I’m finding my final year in college to be bittersweet – exciting and terrifying. Looking back on my years here, I can’t capture into words all that I have gained and become. College is transformative and lasting. My time here will never be forgotten, and I will always look back at parts with love.
As a final blog, I want to talk about one of the most important pieces of my time here. My mentors, my advisors, my role models – my professors.
As a student who came in with a strong idea of what I wanted to do, it was shocking how quickly I shed that notion. But then without it, where was I going to go? What was I supposed to do without my idea of the future to hold my hand?
The god’s honest truth is I still have no idea. I don’t know what next year will bring. I don’t even know what next semester will bring. I’ve almost (not quite) come to accept that I’ll probably never know what the future holds for me. Not with certainty, at least.
What I do know is that it will be fine. I will be fine. I know that, not because my professors here have told me, but because they have built me up to be someone who knows myself. They have built me up to be someone who is capable, strong, and powerful. Someone with a voice and someone willing to act when action is due. This hasn’t just happened through classes in my POE, or with only a handful of professors. It has been slow, organic, and expansive.

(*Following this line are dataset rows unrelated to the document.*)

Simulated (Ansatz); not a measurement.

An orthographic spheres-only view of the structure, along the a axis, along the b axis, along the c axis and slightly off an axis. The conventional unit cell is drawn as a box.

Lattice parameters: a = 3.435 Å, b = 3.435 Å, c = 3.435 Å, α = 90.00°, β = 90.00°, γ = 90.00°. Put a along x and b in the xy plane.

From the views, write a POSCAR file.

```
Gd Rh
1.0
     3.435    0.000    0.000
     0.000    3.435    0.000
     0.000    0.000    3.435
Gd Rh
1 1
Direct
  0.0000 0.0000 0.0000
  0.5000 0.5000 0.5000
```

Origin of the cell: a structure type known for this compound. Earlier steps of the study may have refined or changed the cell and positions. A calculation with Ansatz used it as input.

I have been built up by Dr. Neil Pelkey. He has always encouraging me in my writing, and has always read pieces that I send to him, even when they are not quite what he might have been expecting. I have been solidified in who I am by Dr. Donna Weimer, who tells me to never doubt my voice. I have become the person I am today through my classes and discussions with Dr. Alison Fletcher, Dr. Chuck Yohn, Dr. Polly Walker, Dr. Uma Ramakrishnan, Dr. Norris Muth… The list can go on because each and every professor I have interacted with here has given me something different, something wonderful.
Even when I have hated classes, disliked teaching styles, and disagreed, I have felt supported and encouraged by our faculty as a student here.
You can say a lot about the college admissions process. I remember it. It feels like all colleges promise you something shiny and new, and it’s terrifying. You’re making a major decision that will impact your life immensely. That’s not something to take lightly. Investigate, visit the campus, talk to students, do your research. I cannot tell you if this is your school. Only you can decide that.
What I do know for myself, and what I can say is that I would not be the same person I am today if I had not gone here. That fact is thanks to the faculty, staff, and students here. They have cared for me, they have advised me, they have let me cry when tears were what I needed. There are no words I can express that will fully capture the gratitude I feel for those three groups of people here. But with my very last blog here, I thought I might try.
Enjoy your college search. Be inquisitive, ask questions, assert yourselves. You’ll know the right choice when the time comes.